Wednesday, November 16, 2011

My Cousins Tracing Their Roots

Chew Joo Chiat my great grand-father and also a Singapore pioneer was buried at Bukit Brown Cemetery on 11 February 1926. After his death his eldest son Chew Cheng Liam (my grandpa) and his brother Chew Cheng Swee observed the traditional Qing Ming Jie (情明节)or Tomb Sweeping Festival Day every year. They visited the tomb and paid the workers around there to sweep the tomb clean including removing the overgrown vegetations. Cooked food and cakes were offered on the alter fronting the tombstone, followed by burning of joss sticks and prayer. Lastly joss papers representing gold and silver were burned for the deceased to use in the other world.
After the death of his two sons, Qing Ming Jie Festival tradition for the family was continued annually by the descendants of his second son. I have no idea why his eldest son's family members did not carry on with the tradition.

I was very keen to visit my great grandpa's tomb but non of the descendants from my grandpa knew the site. The opportunity came in 2008 when I made contact with an uncle (Chew Cheng Swee's son). During the 2009 Qing Ming Festival my uncle and his son showed me the way to Chew Joo Chiat's tomb. On looking at the tomb, many thoughts passed through my mind. One was how he being a pauper had succeeded to become a millionaire. My final thought was how many of Chew Joo Chiat's descendants know of their roots especially their family tree in Singapore begins with him. I am building Chew Joo Chiat's family. There are now about 200 and is still adding.

In September 2011 I guided my two young cousins Ivan and Gregory to our great grandpa's tomb. It was not an easy task to search for the site based on my memory of two years ago. Luckily my memory was still good and I managed to find the route to the tomb. Our search was made easier by directional sign with arrow pointing. They were provided by courtesy of the Asia Paranormal Investigators to the tomb sites of most Singapore past pioneers. By following two more such directional signs, we found the tomb. There was a notice hanging at the side of the tomb that gave the name of the deceased, his date of death plus a brief of his family history.
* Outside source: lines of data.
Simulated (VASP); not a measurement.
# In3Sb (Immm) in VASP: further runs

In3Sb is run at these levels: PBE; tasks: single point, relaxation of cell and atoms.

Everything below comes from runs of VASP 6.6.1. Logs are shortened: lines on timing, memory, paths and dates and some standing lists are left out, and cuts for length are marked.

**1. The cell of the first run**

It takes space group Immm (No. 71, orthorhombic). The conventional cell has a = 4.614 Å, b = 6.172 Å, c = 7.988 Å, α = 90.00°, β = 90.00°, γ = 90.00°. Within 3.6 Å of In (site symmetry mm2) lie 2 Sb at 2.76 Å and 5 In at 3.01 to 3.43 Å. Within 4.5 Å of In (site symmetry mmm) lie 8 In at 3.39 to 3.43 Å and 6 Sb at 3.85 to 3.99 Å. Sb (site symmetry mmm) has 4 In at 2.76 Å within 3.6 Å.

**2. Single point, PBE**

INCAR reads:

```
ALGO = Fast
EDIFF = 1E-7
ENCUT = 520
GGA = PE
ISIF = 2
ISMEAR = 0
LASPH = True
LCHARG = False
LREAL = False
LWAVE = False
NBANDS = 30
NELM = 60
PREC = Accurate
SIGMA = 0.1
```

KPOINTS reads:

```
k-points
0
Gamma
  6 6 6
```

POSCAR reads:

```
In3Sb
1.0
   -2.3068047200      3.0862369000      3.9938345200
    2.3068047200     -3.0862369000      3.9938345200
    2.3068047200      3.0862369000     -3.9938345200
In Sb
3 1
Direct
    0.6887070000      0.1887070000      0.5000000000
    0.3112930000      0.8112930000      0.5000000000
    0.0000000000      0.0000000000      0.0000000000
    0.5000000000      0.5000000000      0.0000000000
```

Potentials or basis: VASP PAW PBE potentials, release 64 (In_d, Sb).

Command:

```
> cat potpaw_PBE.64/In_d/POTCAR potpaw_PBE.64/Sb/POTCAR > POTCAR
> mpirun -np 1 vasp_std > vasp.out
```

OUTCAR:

Chew Joo Chiat's tomb was covered with overgrown vegetation and creepers, except for the tombstone and the cemented frontage. The main tombstone had only Chinese characters. The names of his children and grand children were carved on it. I saw my dad's name there. Two small side tablets, one on each side written in English with red paint showed his date of death. We took many pictures and video clips. They will become family teasures in future when the destruction of Bukit Brown Cememtery is completed. The authority had already planned to construct a dual four-lane road through Bukit Brown in 2013. Later on the cemetery would become a housing estate for the living.

I am now passing the baton to my two young cousins. My next visit will be with my immediate family members. My daughter has shown interest. I may get one of my sibblings to come along. I hope the authority will preserve Bukit Brown Cemetery as Singapore's heritage site so that my relay team as well as others can keep on running.